February 13, 2004 . VOLUME 97 . NUMBER 14 . BACK TO HEADLINES . ARCHIVES


A letter from the president: Brian Rosenberg on raising tuition

By BRIAN C. ROSENBERG




I write to inform you that the Board of Trustees has set the total for tuition, room and board, and fees at Macalester for 2004-2005 at $34,156. Tuition will be $26,638, room and board $7,350 and the activity fee $168. This represents an increase of 6.9 percent over the 2003-2004 total of $31,944.

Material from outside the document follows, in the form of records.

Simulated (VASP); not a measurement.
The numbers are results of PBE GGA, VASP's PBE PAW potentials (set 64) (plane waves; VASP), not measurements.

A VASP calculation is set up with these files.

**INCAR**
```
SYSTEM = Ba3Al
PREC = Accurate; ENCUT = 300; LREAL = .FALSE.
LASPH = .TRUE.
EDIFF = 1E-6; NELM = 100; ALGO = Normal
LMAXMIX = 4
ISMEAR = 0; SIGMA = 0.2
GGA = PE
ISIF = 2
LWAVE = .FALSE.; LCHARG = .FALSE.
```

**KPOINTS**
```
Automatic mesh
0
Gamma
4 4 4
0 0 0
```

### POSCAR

In the view of the Board, the increase is necessary to ensure that Macalester can sustain and enhance the quality of the education it provides. During the past decade, quality at Macalester—as measured by admissions and retention rates, levels of student satisfaction and accomplishment, excellence of facilities and personnel, national rankings and many other factors—has been steadily improving. In the most recent U.S. News and World Report survey, Macalester’s academic reputation was judged to be fifteenth among all liberal arts colleges in the nation, an assessment of great and tangible value to all of our students and alumni. Indeed, we believe that the value of an investment in a Macalester education—both financial and personal—has never been greater. At the same time, the college has remained near the very bottom of its 40-school comparison group in both price and tuition revenue. We take natural pride in our ability to manage our resources carefully and to provide nationally-recognized excellence at a lower cost, but it will be difficult to maintain our comparative quality, and to offer all students the value they expect, if this substantial difference in revenue persists or expands. Even with this increase, Macalester will remain among the least costly of the premier private colleges and universities in America. Our 2004-2005 total for tuition and fees will be less than the current year’s total for many of those schools.

At the same time, Macalester remains committed to being accessible to as many qualified students as possible and to meeting the full financial need of all students admitted to the college. Nearly three-fourths of all Macalester students receive grant aid; our tuition discount rate—that is, the percentage of tuition that we give back in the form of grant aid to students—is nearly 45 percent this year; our financial aid budget next year will approach $22 million. (The net operating budget, exclusive of financial aid, will be about $64 million.) All of these figures are much higher than those at most of our comparison schools, a sign that Macalester continues to serve a population that is far more diverse economically than do those schools. We remain determined to do so. For those students with financial need, the aid package will be adjusted upward to reflect the increase in costs.

Macalester’s financial health is dependent on endowment income (40 percent of the operating budget), net tuition revenue (tuition revenue minus financial aid, 54 percent) and gifts and other income (six percent). While the endowment remains strong, it now sits near the middle of our comparison group because of recent declines in the stock market and because of the college’s formerly large holdings in Reader’s Digest Association stock. Fundraising, while improving, also lags behind comparison schools.

Some of our budget goes to pay for the various items that support the operations of the college, and some of those items—insurance and library materials, for instance—are increasing in cost at a rate that far exceeds our rate of tuition increase. The bulk of our budget, however, is spent on people, and this is also the portion that affects students most directly and profoundly: we employ one full-time faculty member for every 11 students, and these are supplemented by more than 300 staff members working to support our educational mission. These numbers are not profligate: our student/faculty ratio is comparable to that of most of the outstanding liberal arts colleges in the country, and our staffing levels are in fact much leaner than those at almost all of our peer institutions, a tribute to the quality and dedication of Macalester employees.

I should note, finally, that the amount we spend on the education of each student at Macalester remains well in excess of even the full rate of tuition and fees. Creating a residential learning community of the highest quality is an expensive business, though in my view the results for our students over the course of their lives more than justify the effort and expense. Every Macalester student’s education is subsidized by income from the college’s endowment and by the generosity of past and present donors, with the extent of the subsidy determined by level of need. Among our most important goals is to inspire through our actions increased generosity, so that our determination to offer high quality programs will not impose an unreasonable financial burden on our students in the future.

Among my own goals is to be as frank and forthright as I can about the operations and aspirations of our college. In that spirit, I would be pleased to answer any questions you have about the issues outlined in this letter.